Wednesday, 9 September 2015


With Elizabeth II now the longest reigning monarch in British history, here is Colin Liddell's look at her significance published in 2012 on the occasion of her Diamond Jubilee. 

With the incessant barrage of adulation unleashed by the media on the occasion of Queen Elizabeth’s Diamond Jubilee, the bigger picture has slipped down the back of Britain’s national sofa yet again.

While we have heard lots of twaddle about what a subtle manager of the national psyche she is and how similar to us she actually is (minus her diamonds, caviar, and gilded carriages), nobody seems to have much of a grasp on what monarchy in the 21st century actually is, or of the rationale behind it. The gap where that unasked and unanswered question lies seems for the most part to be clogged with trashy platitudes like “if we didn’t have a Queen we’d have to have a president” and “I suppose it’s good for the tourists.” Very profound!

The problem the Queen has is not only that she doesn’t rule but that everybody, including the tourists, knows that she doesn’t rule. We even know that the Honours List isn’t her doing, but merely something the leaders of the Labour, Tory, and Lib-Dem Parties cook up between themselves to give worthless cronies like Baroness Warsi the kudos they couldn’t achieve at the ballot box.

The fact that the Queen exists in this odd vacuum explains all the irritatingly deferential talk she generates about what a graceful and dignified woman she is. As this positive public perception is a bit forced, its corollary is that most people have a largely negative attitude about her successor Prince Charles, with most people hoping that his mum will outlive him so that ‘Wills’ can take over (hopefully before he divorces Kate and after he has sired the next generation of tabloid fodder).

This is the approximate state of thinking vis-à-vis the Royal Family in the nation at large at present, and, of course, it completely misses the point. Whether Queen Liz has a dull, tweedy dignity that gradually grows on ‘one,’ or whether Prince Charles is a bit of an eccentric nincompoop with a penchant for fads is utterly irrelevant. It has nothing to do with the essence of royalty.

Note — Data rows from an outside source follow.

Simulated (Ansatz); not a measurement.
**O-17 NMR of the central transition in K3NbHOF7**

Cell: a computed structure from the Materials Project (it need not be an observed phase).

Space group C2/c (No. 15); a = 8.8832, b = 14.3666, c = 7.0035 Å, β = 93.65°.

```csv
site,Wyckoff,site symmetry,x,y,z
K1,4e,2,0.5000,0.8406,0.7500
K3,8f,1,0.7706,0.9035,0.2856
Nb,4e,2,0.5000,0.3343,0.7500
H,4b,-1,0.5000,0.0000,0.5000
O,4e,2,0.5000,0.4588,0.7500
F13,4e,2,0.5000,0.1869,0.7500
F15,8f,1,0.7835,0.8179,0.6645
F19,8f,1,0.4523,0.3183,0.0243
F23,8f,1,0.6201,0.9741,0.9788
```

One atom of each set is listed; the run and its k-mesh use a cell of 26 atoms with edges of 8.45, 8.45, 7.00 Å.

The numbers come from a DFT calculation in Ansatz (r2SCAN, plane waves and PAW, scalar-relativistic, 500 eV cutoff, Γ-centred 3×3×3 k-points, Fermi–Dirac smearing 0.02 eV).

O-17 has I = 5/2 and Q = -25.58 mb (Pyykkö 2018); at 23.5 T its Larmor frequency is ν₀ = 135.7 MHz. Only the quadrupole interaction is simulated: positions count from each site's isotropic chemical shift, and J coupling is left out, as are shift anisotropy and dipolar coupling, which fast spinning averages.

Monarchs who don’t rule – and British monarchs ceased ruling sometime in the 18th century – can only have one function, that is, to act as talismans or lucky charms for their nation. If they succeed in bringing luck, then they can be considered to have done their job, regardless of their other imperfections, whether these include talking to trees (George III), marrying American divorcees (Edward VIII), or stuttering (George VI). Selection, it should be remembered, is not by ballot, but merely consists of appearing in the right birth canal at the right moment.

Monarchy without power not only has a hint of the mystical about it, it is in fact entirely mystical and nothing else but mystical, and it must be judged in these terms, rather in the same way as you would judge the juju from your local witch doctor (a real possibility in modern Britain).

So, what are we to make of Liz? What kind of totem or lucky charm has she been to the Great British nation? Luckily – or rather unluckily – her long stint as monarch has made this abundantly clear. While Queen Victoria’s reign saw Britain maintain and even expand its position as the leading country of the world, and the reigns of George V and VI saw Britain successfully, but with great cost, ride out two terrible world wars, Liz’s reign has seen Britain tumble not only off the roof but deep into the basement, where a mineshaft is now threatening to re-open.

The Coronation 1953: hopes were high.
Back in 1952 Britain had a massive manufacturing sector, with a leading position in some of the world’s cutting-edge technologies, like jet travel and nuclear power. It also had an extensive if somewhat reduced overseas network of colonies and semi-colonies. To these assets could also be added an indigenous, socially harmonious, and hard-working population that did not need to be policed by hundreds of thousands of CCTV cameras and thought crime legislation. In an era before welfare moms, gay marriage, and rocketing divorce, the family structure, the basis of society, was in particularly good health. Street parties in 1953 (when the Coronation was held) were natural and spontaneous. Not contrived and awkward as they are today.

Following Lizzie’s coronation – which probably broke some unknown taboo by being televised – the country’s overseas influence increasingly evaporated, with foreign policy parcelled off to Washington and everything else to Brussels and a home-grown, Stasi-like, nanny state commissariat. The once proud manufacturing industries and stable social structure now lie in ruins as the country becomes a dumping ground for Third World exports, immigration, and culture. While many countries have faced similar problems, there is no denying Britain’s shocking relative decline since 1952, during a period when we faced no serious wars or proximate enemies.

Of course, none of this is directly Liz’s fault in the same way that the achievements of Queen Victoria's reign were not directly or even indirectly her doing, but if there is any point in having a powerless monarch, surely that point is in having them as a lucky charm or glorified rabbit’s foot. This was often how kings and queens were considered by the ancients. The Chinese even coined a phrase for it, “the mandate of heaven,” and promptly replaced them when they lost that.

Yes, Lizzie can look back on 60 years of behaving in a dignified manner and not shooting too many deer on her Balmoral Estate, but, at the end of the day, this is a woman who simply does not have the mandate of heaven, and while she has sailed serenely enough through her own reign, the country has sunk around her.